Many of us "old timers" remember the advent of logic (HDL) synthesis circa the late 1980s / early 1990s and its dramatic boost to productivity (prior to this, we were designing our chips as gate-level schematics).
Similarly, we also remember the disappointments associated with the initial forays into what was termed "behavioral synthesis". The problem was – and still is – the fact that although computers can perform vast numbers of mind-numbing calculations very quickly, they still can't match people when it comes to high-level decision making skills.

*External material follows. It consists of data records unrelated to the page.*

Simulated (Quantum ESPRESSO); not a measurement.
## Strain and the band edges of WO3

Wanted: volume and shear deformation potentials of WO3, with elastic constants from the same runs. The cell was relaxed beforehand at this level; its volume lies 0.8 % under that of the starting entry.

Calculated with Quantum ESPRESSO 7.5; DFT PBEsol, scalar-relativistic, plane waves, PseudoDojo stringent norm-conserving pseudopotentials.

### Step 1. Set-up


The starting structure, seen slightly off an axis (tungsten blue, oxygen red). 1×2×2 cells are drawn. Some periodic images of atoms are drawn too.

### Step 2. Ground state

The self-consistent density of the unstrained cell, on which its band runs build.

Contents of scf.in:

This is why Catapult C Synthesis from Mentor is proving to be so successful, because it combines sophisticated synthesis technology with human guidance and initiative. The Catapult C engine takes an un-timed ANSI C++ representation of the design and presents you with a graphical representation that identifies constructs like loops and allows you to state whether they should be unraveled, partially unraveled, or left alone. You can also specify if you wish to pipeline loops and other constructs, perform resource sharing on specific entities, and so forth.
A key point here is that all of these decisions are stored in the form of a side file – the original C++ representation remains untouched. This means that you can experiment with multiple "what-if" scenarios targeted toward different implementation platforms (an ASIC versus an FPGA, for example) or different architectures within the same platform.
When you are ready, you can press the "GO" button and Catapult C will generate the RTL that you subsequently pass to your downstream RTL Synthesis engine.
Catapult C has proven to be extremely successful, but there's always room for improvement. Hence the recent announcement by Mentor and Altera of an enhanced Catapult C design flow that enables users to implement complex DSP algorithms in high-performance FPGAs directly from industry standard ANSI C++.
The idea here is that if you have a statement like c += a*b; in your C++ source code (where a, b, and c are vectors), you may ultimately end up with an FPGA implementation in which a DSP block performs the a*b portion of the calculation and generates an intermediate result that we'll call i. This intermediate result may then be routed into a block of standard FPGA fabric, which performs the c+=i portion of the calculation. This implementation may end up with a maximum frequency (Fmax) of say 250 MHz.
The alternative is to call an accelerated library element in your C++ code. In the case of this particular example, we would use the following statement: c = Alt_Mac(a,b); This would ensure that the entire c += a*b; calculation is performed within one of the FPGA's DSP blocks, thereby increasing the Fmax to around 350 MHz.
On the one hand this is a step away from an "ideal" high-level synthesis solution that automatically does everything for us. On the other hand, this is a simple-to-implement and pragmatic solution that is claimed to deliver 50-to-80 percent DSP Fmax performance improvements, to provide a low-effort path to dedicated DSP hardware creation, and to offer a cost-per-channel advantage over expensive, power-hungry discrete digital signal processors for high-performance applications.
And the cool thing about all of this is that the latest-and-greatest Catapult C update release already includes these accelerated library elements. When you select a technology, you will see an accelerated library for that technology. In order to learn how to use these accelerated library elements, simply go to the Help menu, select the Tool Kits option, and locate the Accelerated Library tool kit. This will provide you with a wealth of documentation, including pre-built examples showing how this stuff all works.